It is fine with me that you started a new thread and that you will continue to post on the older thread. I will be glad to continue to reply to you on the other thread as well as on this one.

You wrote: “is it not justified that I am not authentic at times to protect myself from potential suffering?”

If you were held in extreme captivity, as in a criminal scenario, a gun pointed at you, then of course it is not time to be honest, you say whatever you need to say to stay alive. But in most life situations, although danger is a possibility it is unlikely or the danger is not that horrendous.  it is better to be honest, not to share too much, but just enough so to not compromise yourself unnecessarily.

I am not suggesting that you will be honest at work because it is the moral or ethical thing to do but because it will help your well being, that is, long term there will be less suffering for you if you are honest.

You wrote: “It is hard for me to be courageous when I am worrying about keeping a roof over my head”. You shared that the job doesn’t pay well, is menial, the kind of job that is the “bottom of the ladder, the work nobody wants to do”. Well, if you lose it, I suppose you can get another menial job that doesn’t pay well, one that nobody wants to do, no?

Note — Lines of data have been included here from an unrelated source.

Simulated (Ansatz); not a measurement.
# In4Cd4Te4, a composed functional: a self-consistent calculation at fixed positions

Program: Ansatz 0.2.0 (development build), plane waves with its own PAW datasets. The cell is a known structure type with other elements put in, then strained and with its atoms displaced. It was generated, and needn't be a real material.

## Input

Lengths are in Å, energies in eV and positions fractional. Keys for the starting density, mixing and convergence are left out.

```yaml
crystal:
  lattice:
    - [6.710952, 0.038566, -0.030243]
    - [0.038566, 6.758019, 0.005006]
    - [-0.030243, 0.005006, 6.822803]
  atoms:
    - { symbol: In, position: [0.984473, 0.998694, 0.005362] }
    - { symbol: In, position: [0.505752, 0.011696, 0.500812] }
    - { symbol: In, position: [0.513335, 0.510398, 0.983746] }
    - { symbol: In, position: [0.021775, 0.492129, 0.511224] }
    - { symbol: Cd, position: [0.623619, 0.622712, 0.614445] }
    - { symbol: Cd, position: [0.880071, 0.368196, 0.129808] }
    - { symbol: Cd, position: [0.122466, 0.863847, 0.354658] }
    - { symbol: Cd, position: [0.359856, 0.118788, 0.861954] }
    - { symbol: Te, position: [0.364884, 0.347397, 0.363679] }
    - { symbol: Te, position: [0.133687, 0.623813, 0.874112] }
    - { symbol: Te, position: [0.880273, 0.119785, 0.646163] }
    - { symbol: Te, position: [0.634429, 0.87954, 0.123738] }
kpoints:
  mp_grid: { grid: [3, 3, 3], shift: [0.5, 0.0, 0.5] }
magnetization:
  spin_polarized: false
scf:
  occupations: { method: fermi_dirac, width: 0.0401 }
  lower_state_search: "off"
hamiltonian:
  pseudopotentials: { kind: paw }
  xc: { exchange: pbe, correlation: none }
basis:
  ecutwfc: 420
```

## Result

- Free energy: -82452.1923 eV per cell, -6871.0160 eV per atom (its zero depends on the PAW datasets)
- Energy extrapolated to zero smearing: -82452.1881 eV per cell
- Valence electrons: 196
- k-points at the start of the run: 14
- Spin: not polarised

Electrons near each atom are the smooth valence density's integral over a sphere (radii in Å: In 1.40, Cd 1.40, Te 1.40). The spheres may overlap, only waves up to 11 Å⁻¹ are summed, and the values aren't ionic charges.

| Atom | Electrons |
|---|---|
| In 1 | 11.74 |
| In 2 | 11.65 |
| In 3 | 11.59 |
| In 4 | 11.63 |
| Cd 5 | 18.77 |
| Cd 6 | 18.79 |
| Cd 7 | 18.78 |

I mean it is not that you will be losing a good paying job with lots of people waiting to take your spot. This is not a job worth you unnecessarily compromising yourself but it is a good opportunity for you to practice courage. Think to yourself: what is the risk involved, what is likely to be the retaliation?

As is, with the compromises you make, feeling like a fraud and losing sleep over it, you are not likely to last at the job. So why not try something different (courageously and honestly asserting yourself)?